Gulls' feet are not adapted for perching on thin wire. This Black-Headed Gull teetered and flapped for a few seconds before it decided that the place was impossible and flew off.

The Grey Heron near the Italian Garden was having a good stretch.

The young one at the Dell restaurant was playing with a dead leaf.

In the water nearby, an immature male Shoveller was finding the leaves no obstacle to feeding.

A skein of Canada Geese flew up the Serpentine.

There was no sign of a Little Owl in the tree near the Albert Memorial until after 3 pm, when the male came out to have a look around. By this time the light was so dim that he was almost invisible.


  1. re Pied Wagtails: in the wild, I think I've mostly seen them on the shores of small rivers and brooks, flat ground anyway. Or was that Grey Wagtails?
    And yes, often in unlikely seeming man-made spaces- like the pavement in the Olympic Park residential area, a most sterile seeming ground.
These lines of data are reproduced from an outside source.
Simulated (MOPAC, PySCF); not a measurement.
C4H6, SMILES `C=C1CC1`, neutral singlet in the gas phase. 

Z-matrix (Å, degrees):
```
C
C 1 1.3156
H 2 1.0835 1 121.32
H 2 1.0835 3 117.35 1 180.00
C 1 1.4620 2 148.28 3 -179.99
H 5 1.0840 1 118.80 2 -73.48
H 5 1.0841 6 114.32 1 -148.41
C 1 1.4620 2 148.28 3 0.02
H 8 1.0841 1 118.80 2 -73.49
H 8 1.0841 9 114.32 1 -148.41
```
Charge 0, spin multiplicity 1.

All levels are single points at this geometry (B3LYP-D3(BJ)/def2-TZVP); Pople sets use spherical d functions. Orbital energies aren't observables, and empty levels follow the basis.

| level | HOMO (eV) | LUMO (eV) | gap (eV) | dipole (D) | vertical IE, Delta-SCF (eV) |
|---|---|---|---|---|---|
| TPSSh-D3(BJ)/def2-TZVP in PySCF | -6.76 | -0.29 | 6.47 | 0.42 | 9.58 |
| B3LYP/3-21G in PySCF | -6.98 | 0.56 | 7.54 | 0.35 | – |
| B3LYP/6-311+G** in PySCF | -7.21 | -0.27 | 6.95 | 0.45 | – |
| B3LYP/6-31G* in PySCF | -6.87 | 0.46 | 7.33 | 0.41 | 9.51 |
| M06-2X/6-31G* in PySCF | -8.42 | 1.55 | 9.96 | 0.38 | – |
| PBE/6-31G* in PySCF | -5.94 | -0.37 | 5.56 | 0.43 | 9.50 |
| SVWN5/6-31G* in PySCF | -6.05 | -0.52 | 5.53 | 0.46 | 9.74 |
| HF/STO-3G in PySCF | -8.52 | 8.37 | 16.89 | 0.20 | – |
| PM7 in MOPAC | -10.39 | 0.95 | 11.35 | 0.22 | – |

    1. Grey Wagtails seem much more bound to the edges of water than Pied Wagtails. There was a very tame, and very bold, Pied Wagtail in Queensway a few years ago, which ran around between the ankles of pedestrians and the wheels of cars, confident of its speed. It would run up to you to be thrown little bits of cheese.

  2. Ralph, have you seen any Blackcaps recently? It's very depressing thinking about ambelopoulia in Cyprus or about all those hunters along the traditional migration routes of European birds, so it's no wonder I hope my local Blackcaps follow the example of the Dutch and German ones which winter in the UK. (Some of my local Blackcaps do winter in Britain).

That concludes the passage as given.